EQT Corp. on Wednesday announced the sale of the Big Sandy Pipeline to Spectra Energy Partners, LP for $390 million. The transaction is expected to close during the third quarter of 2011.
Big Sandy is an approximately 70-mile, 20-inch diameter, natural gas pipeline regulated by the Federal Energy Regulatory Commission (FERC). Placed in service in April 2008 with a current capacity of 171,000 Dth per day, Big Sandy transports natural gas from the Langley, Kentucky natural gas processing complex, to ultimately the Mid-Atlantic and Northeast markets.
"The sale of our Big Sandy Pipeline is another step in our commitment to prioritize our capital and accelerate our most profitable investment opportunities, which means primarily Marcellus and also Huron development activities. We will continue to fund this acceleration through our operating cash flow, additional asset sales and available debt capacity," said David Porges, chairman, president and chief executive officer. "We have contracted for capacity to ensure delivery of our growing Huron production and look forward to working with Spectra Energy Partners."

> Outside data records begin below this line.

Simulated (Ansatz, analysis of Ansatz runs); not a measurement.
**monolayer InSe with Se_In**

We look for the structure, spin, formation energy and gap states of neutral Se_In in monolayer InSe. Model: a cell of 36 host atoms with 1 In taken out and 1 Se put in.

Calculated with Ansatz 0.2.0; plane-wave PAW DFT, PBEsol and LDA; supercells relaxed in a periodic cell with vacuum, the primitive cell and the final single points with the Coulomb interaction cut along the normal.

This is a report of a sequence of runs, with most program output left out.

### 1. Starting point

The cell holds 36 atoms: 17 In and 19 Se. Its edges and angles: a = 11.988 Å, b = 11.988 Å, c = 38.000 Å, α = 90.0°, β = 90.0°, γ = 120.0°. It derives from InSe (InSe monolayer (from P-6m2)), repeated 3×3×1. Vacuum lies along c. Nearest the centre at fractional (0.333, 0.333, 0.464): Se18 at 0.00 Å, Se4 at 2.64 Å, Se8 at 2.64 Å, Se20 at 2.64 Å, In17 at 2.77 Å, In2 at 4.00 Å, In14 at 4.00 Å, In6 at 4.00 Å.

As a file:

EQT will invest the majority of the proceeds in developing the Company's approximately 520,000 Marcellus acres, including associated midstream gathering; and to develop its extensive Huron reserves. EQT now expects to drill 100 Marcellus wells and 120 Huron wells in 2011. The Company's 2011 CAPEX forecast is increased to between $1,200 and $1,250 million; of which approximately 75% will be used for well development. As a result of this additional investment, EQT is increasing its 2011 production sales volume guidance to between 185 and 190 Bcfe; and establishes a preliminary 2012 volume target of between 245 and 250 Bcfe. A final 2012 target will be set when the Company establishes its 2012 capital budget later this year.
EQT Corp. is an integrated energy Company with emphasis on Appalachian area natural gas production, gathering, transmission and distribution.